Power/Performance Bits: Dec. 21

Compact optical amplifier
Researchers at Chalmers University of Technology propose a new optical amplifier design that is compact, high-performance, and doesn’t generate excess noise.

“We have developed the world’s first optical amplifier that significantly enhances the range, sensitivity and performance of optical communication, that does not generate any excess noise – and is also compact enough to be of practical use,” says Ping Zhao, Postdoc at the Photonics Laboratory at Chalmers.

The new amplifier fits in a small chip just a few millimeters in size, compared to previous amplifiers that have been several thousand times larger. The light amplification in the project is based on the Kerr effect, which can amplify light without causing significant excess noise.

They researchers noted that the level of performance the amplifiers offer allows them to be placed more sparingly. They also work in a continuous wave (CW) operation rather than a pulsed operation only.

“What we demonstrate here represents the first CW operation with an extremely low noise in a compact integrated chip. This provides a realistic opportunity for practical use in a variety of applications. Since it’s possible to integrate the amplifier into very small modules, you can get cheaper solutions with much better performance, making this very interesting for commercial players in the long run,” said Professor Peter Andrekson, Head of the Photonics Laboratory at the Department of Microtechnology and Nanoscience at Chalmers.

“This amplifier shows unprecedented performance. We consider this to be an important step towards practical use, not only in communication, but in areas including quantum computers, various sensor systems and in metrology when making atmospheric measurements from satellites for Earth monitoring.”

Efficient optical switch
Researchers from Skolkovo Institute of Science and Technology (Skoltech), IBM Research, and Bergische Universität Wuppertal developed an optical switch that can perform 1 trillion operations per second while being energy efficient and requiring no cooling.

In addition to its primary transistor-like function, the switch could act as a component that links devices by shuttling data between them in the form of optical signals. It can also serve as an amplifier, boosting the intensity of an incoming laser beam by a factor of up to 23,000.

The device relies on two lasers to set its state to “0” or “1” and to switch between them. A very weak control laser beam requiring only a few photons is used to turn another, brighter laser beam on or off.

“What makes the new device so energy-efficient is that it only takes a few photons to switch,” said Anton Zasedatelev of Skoltech.

The switching occurs inside a microcavity created from a 35-nanometer thin organic semiconducting polymer sandwiched between highly reflective inorganic structures. The microcavity keeps incoming light trapped inside for as long as possible to favor its coupling with the cavity’s material.

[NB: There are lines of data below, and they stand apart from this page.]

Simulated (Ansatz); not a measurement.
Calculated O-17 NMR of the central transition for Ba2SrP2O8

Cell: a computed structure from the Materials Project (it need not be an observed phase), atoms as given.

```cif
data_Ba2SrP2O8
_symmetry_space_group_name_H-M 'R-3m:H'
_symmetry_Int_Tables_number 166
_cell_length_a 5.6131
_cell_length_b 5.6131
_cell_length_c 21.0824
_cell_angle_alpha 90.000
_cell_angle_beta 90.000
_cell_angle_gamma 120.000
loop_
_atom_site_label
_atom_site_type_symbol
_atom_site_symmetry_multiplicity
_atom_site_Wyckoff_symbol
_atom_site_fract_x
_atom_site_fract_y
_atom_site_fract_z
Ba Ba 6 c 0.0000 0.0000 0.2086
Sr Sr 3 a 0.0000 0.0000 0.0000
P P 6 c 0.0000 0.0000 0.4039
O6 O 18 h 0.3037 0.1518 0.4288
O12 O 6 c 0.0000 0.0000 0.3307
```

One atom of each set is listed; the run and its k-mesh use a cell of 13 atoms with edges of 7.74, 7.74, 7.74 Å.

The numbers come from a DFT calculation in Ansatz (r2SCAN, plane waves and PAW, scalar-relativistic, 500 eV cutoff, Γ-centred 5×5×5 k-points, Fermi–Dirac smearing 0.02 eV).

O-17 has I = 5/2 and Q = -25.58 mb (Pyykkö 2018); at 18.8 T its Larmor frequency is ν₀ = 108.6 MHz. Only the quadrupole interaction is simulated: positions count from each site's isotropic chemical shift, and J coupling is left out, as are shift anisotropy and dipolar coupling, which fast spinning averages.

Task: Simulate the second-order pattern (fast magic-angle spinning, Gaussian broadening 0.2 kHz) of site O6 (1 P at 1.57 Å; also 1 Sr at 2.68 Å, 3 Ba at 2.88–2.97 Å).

The researchers said that this light-matter coupling forms the basis of the new device. “When photons couple strongly to bound electron-hole pairs — aka excitons — in the cavity’s material, this gives rise to short-lived entities called exciton-polaritons, which are a kind of quasiparticles at the heart of the switch’s operation.

“When the pump laser — the brighter one of the two — shines on the switch, this creates thousands of identical quasiparticles in the same location, forming so-called Bose-Einstein condensate, which encodes the “0” and “1” logic states of the device.”

The team used a control laser pulse seeding the condensate shortly before the arrival of the pump laser pulse to switch between the two levels of the device. This stimulates energy conversion from the pump laser, boosting the amount of quasiparticles at the condensate. The high amount of particles in there corresponds to the “1” state of the device.

“In our Skoltech labs we achieved switching with just one photon at room temperature. That said, there is a long way to go before such proof-of-principle demonstration is utilized in an all-optical co-processor,” added Professor Pavlos Lagoudakis, who heads the Hybrid Photonics Labs at Skoltech.

The team plans work to continue lowering the power consumption further and integrate it with a toolkit of all-optical components.

Cooling with kirigami
Researchers from Osaka University, Oita National College of Technology, and Tokyo Polytechnic University used kirigami techniques to improve passive convective cooling using cellulose nanofiber films. Kirigami is a paper art that uses cutting in addition to folding to create structures.

By stretching a simple kirigami “net decoration” pattern called amikazari, the cuts in the cellulose nanofiber film can open into holes that allow air to flow through them. They have better cooling properties than uncut films by default, but applying air flow to them dramatically improves the cooling ability.

Using laser-cut films based on traditional designs, the team performed a heat-dissipation test with irradiated light on a graphite-blackened area and observed a dramatic difference in the maximum temperature between the kirigami film and the uncut film under air flow. “We also developed ‘cool’ light sources by creating powder electroluminescent devices, which are normally prone to overheating, on top of the cellulose nanofiber films” said Kojiro Uetani of Osaka University.

Thermal resistance was reduced to about one-fifth of what it was before applying the kirigami system. “The kirigami heat-dissipation concept enables new thermal designs using various film materials as heat-dissipation components and is expected to inspire a wide range of new cooling devices and methods for use in next generation electronics,” said Masaya Nogi of Osaka University.

The researchers believe that the flexibility of the cooling material could benefit wearable devices and non-rigid electronics.